Last year we called for an impartial inquiry into the role of banking and the independent commission announced this week by the chancellor of the exchequer fits the bill in terms of remit and membership. Society needs banks but not the self-serving kind we have today. The commission has an opportunity to put this right. In doing so it will need to acknowledge banks' vital contribution and distinguish that from the clutter of other financial activities that banks have accrued and now encumbers the system. This is important work, for if the commission is successful it can help to solve society's riddle, “when is a bank not a bank?”

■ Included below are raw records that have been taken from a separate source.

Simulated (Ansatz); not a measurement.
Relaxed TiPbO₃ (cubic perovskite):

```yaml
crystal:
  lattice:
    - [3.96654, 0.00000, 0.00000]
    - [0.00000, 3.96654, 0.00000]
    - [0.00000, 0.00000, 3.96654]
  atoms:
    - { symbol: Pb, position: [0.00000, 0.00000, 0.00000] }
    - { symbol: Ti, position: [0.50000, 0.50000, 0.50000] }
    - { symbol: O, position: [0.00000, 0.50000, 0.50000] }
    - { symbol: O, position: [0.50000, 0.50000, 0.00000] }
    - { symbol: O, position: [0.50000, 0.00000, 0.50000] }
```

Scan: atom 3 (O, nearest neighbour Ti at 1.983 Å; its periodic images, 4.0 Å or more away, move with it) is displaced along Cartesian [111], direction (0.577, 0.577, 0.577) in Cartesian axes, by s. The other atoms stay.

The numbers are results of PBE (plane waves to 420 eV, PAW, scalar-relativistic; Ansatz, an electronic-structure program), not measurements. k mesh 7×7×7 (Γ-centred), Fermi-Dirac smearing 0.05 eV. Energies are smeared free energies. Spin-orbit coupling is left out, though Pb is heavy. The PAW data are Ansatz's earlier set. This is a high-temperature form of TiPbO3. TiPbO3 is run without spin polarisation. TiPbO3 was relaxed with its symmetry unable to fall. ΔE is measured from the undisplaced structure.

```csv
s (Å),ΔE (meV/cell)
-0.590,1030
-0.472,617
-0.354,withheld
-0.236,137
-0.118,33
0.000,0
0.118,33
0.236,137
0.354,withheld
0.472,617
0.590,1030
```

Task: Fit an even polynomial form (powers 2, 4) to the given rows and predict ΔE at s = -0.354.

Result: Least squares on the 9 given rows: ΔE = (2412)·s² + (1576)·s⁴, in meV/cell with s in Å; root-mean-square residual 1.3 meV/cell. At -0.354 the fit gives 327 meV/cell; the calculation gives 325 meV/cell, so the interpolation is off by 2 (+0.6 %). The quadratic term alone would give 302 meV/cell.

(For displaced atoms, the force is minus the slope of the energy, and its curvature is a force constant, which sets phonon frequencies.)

It is difficult to think of an industry that plays a more vital role in the global economy than banking. In taking surplus cash from people, businesses and governments and lending it to others, banks set the economic machine in motion and keep it running. Without this intermediation, money would not change hands, economic growth would stall and society would ossify, as inheritance replaced entrepreneurship as the principal means of wealth transfer.
Somehow, over the past quarter of a century, banks lost sight of their core mission. Encouraged by voracious shareholders seeking short-term gains and eased by deregulation and technology, the banking model became increasingly complex. Financial innovation changed from a tool to facilitate capital flows into a moneymaking technique for the bankers and their shareholders. Banks became unrecognisable conglomerates doing a myriad things that added little value to and often detracted from the socially useful activity that was at their core.